Occasionally, users want to render certain shapes differently than the methods available in the standard release of Scalefrom. This can be a way to achieve altered vertex transformations, or special fragment shader fill effects.
Generally, only small subsets of shapes within a movie need special rendering effects. These objects are identified in ActionScript by using the AS2 extension properties “rendererString” and “rendererFloat”, or the AS3 extension methods “setRendererString” and “setRendererFloat”. Refer to the AS2 Extensions Reference and AS3 Extensions Reference for details on their usage. Setting a string and/or float on a movie clip causes an instance of UserDataState::Data to be pushed on the Render::HAL’s UserDataStack member via the HAL::PushUserData function, before the movie clip is rendered. The entire stack is accessible at any time, allowing for the usage of nested data; however, each movie clip can only contain a single String and/or Float. When the movie clip is finished rendering, the UserDataState::Data is popped off the stack, from the HAL::PopUserData function.

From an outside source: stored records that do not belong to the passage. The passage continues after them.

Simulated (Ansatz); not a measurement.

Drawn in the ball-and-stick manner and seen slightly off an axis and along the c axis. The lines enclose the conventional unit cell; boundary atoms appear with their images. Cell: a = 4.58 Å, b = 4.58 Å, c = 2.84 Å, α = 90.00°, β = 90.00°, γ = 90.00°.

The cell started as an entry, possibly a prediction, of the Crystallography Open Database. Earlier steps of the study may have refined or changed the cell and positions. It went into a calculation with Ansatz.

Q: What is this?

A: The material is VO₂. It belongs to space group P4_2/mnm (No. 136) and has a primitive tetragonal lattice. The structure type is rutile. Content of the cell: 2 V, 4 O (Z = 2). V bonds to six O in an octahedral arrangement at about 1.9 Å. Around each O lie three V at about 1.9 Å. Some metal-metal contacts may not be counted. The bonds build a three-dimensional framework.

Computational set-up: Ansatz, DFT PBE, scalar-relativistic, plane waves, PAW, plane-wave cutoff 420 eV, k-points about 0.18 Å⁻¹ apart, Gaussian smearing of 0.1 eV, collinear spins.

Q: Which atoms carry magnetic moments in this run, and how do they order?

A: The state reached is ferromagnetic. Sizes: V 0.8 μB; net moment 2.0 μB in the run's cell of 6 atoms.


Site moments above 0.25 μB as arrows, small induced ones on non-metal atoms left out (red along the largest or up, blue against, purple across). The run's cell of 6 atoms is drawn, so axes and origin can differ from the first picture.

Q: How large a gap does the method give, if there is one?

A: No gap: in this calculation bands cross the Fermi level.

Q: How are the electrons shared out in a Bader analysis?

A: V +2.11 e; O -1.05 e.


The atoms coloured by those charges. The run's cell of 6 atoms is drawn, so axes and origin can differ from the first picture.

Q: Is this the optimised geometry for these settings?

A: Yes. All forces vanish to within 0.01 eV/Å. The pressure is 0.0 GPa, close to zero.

Currently, to perform custom rendering taking into account the user data set on a movie clip, the HAL must be modified. While there are several ways to modify the HAL to perform custom rendering, this example will focus on a simple extension to the internal shader system, by adding a 2D position offset to all shapes that are rendered that have corresponding user data.
For this example create an AS3 SWF, which has a movie clip with instance name “m”, and the following AS3 code:
import scaleform.gfx.*; DisplayObjectEx.setRendererString(m, "Abc"); DisplayObjectEx.setRendererFloat(m, 17.1717);
Using the new shader scripting system in 4.1, we can easily add a new shader feature. In Src/Render/ShaderData.xml, add the highlighted line:
<ShaderFeature id="Position"> <ShaderFeatureFlavor id="Position2d" hide="true"/> <ShaderFeatureFlavor id="Position3d"/> <ShaderFeatureFlavor id="Position2dOffset"/> </ShaderFeature>
This line causes the shader system to use the “Position2dOffset” snippet as a possibility for processing the position data in the vertex shader. Later in the file, add the “Position2dOffset” snippet:
<ShaderSource id="Position2dOffset" pipeline="Vertex"> Position2d( attribute float4 pos: POSITION, varying float4 vpos : POSITION, uniform float4 mvp[2], uniform float poffset) { vpos = float4(0,0,0,1); vpos.x = dot(pos, mvp[0]) + poffset; vpos.y = dot(pos, mvp[1]) + poffset; } </ShaderSource>
This snippet is identical to the “Position2d” snippet, except that it adds the uniform value ‘poffset’ to the post-transformed x and y of the vertex.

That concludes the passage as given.